THIRD AMENDMENT LEASE AGREEMENT

EX-10.14.3 2 dex10143.htm THIRD AMENDMENT TO LEASE AGREEMENT Third Amendment to Lease Agreement

Exhibit 10.14.3

THIRD AMENDMENT LEASE AGREEMENT

This Third Amendment to Lease Agreement (“Amendment”) is entered into as of 8 July, 2011 (the “Effective Date”), by and between BRIAN AVERY, Trustee of the Avery Generations Trust (“Landlord”) and eHEALTHINSURANCE SERVICES, INC., a Delaware corporation (“Tenant”).

RECITALS

A. Landlord and Tenant entered into that certain Lease Agreement dated as of May, 2004, as amended by that certain First Amendment to Lease dated May, 2009, and as further amended by that certain Second Amendment to Lease dated July 1, 2010 (as previously amended, the “Original Lease”; as amended hereby, the “Lease”), for premises consisting of that certain Building containing approximately 17,740 square feet, commonly known as 440 Middlefield Road, Mountain View, California, all as more particularly described in the Original Lease.

B. Landlord and Tenant desire to amend the Lease to extend the Term thereof, and to modify or amend certain other provisions of the Lease as more particularly described below, all on the terms and conditions set forth herein.

NOW, THEREFORE, in consideration of the mutual covenants and agreements set forth below, and for other valuable consideration, the receipt and sufficiency of which is hereby acknowledged, the parties hereto agree as follows:

1. Recitals; Defined Terms. The Recitals set forth above are true and correct and are incorporated into the body of this Amendment as though set forth herein. Except as otherwise expressly provided herein, the capitalized terms used herein shall have the meanings set forth in the Original Lease.

2. Extension of Term. Effective as of the date hereof, the Original Lease is hereby amended to provide that the Term of the Lease shall be extended for an additional eighty four (84) months, commencing September 1, 2011 and ending on August 31, 2018.

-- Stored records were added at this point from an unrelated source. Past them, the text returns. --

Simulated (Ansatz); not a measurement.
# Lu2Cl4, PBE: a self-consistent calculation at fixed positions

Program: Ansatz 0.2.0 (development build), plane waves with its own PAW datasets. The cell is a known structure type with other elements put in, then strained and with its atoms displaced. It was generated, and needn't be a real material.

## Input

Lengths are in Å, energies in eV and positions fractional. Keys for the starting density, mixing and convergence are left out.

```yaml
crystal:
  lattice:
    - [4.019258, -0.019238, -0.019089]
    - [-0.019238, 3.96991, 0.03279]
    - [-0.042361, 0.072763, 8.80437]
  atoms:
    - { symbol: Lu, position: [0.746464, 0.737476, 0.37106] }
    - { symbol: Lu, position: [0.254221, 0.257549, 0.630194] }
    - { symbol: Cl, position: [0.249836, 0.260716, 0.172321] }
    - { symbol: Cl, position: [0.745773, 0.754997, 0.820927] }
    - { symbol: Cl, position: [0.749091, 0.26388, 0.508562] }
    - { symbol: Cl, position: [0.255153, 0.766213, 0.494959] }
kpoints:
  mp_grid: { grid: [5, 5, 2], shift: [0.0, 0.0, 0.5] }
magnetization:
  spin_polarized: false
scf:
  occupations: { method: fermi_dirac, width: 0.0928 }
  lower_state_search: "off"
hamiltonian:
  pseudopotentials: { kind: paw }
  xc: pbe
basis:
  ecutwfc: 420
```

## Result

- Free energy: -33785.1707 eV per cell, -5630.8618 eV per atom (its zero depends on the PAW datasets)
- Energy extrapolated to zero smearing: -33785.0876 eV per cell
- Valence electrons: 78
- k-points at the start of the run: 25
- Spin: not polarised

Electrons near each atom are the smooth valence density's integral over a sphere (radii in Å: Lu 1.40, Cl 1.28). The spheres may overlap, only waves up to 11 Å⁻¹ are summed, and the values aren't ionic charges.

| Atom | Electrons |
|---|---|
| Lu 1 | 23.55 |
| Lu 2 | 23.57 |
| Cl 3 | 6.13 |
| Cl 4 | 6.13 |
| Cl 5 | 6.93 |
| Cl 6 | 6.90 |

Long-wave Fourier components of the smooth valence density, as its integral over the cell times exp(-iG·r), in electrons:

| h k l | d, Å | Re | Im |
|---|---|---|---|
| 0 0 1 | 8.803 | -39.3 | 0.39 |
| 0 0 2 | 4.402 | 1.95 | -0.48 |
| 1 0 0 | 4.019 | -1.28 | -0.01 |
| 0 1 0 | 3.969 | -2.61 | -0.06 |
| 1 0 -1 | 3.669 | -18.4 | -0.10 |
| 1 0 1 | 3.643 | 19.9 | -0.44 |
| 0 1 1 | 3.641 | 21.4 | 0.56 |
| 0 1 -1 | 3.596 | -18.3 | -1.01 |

Base Rent. Section 3.1 of the Original Lease is hereby amended to provide that Monthly Base Rent shall be as follows: (i) for the period from September 1, 2011 through August 31, 2012 (subject to the one-month rate abatement for the month of September 2011 discussed below), Monthly Base Rent shall be payable in the amount of Forty Three Thousand Four Hundred Sixty Three and Dollars ($43,463.00) per month and (ii) for the period from September 1, 2012 and each one-year anniversary thereafter (each, a “Lease Anniversary Date”) during the Term of the Lease, Monthly Base Rent shall be increased on each Lease Anniversary Date to an amount equal to one hundred three percent (103%) of the Monthly Base Rent payable in the immediately preceding month. For illustration purposes, the Monthly Base Rent from September 1, 2012 through August 31, 2013 shall be $44,766.89 per month and the Monthly Base Rent from September 1, 2013 through August 31, 2014 shall be $46,109.90 per month. Landlord hereby waives Tenant’s obligation to pay Monthly Base Rent for the one-month period commencing on September 1, 2011 and ending on September 30, 2011. The foregoing amounts are not subject to any adjustment pursuant to Section 6.6(a)(iii) of the Original Lease.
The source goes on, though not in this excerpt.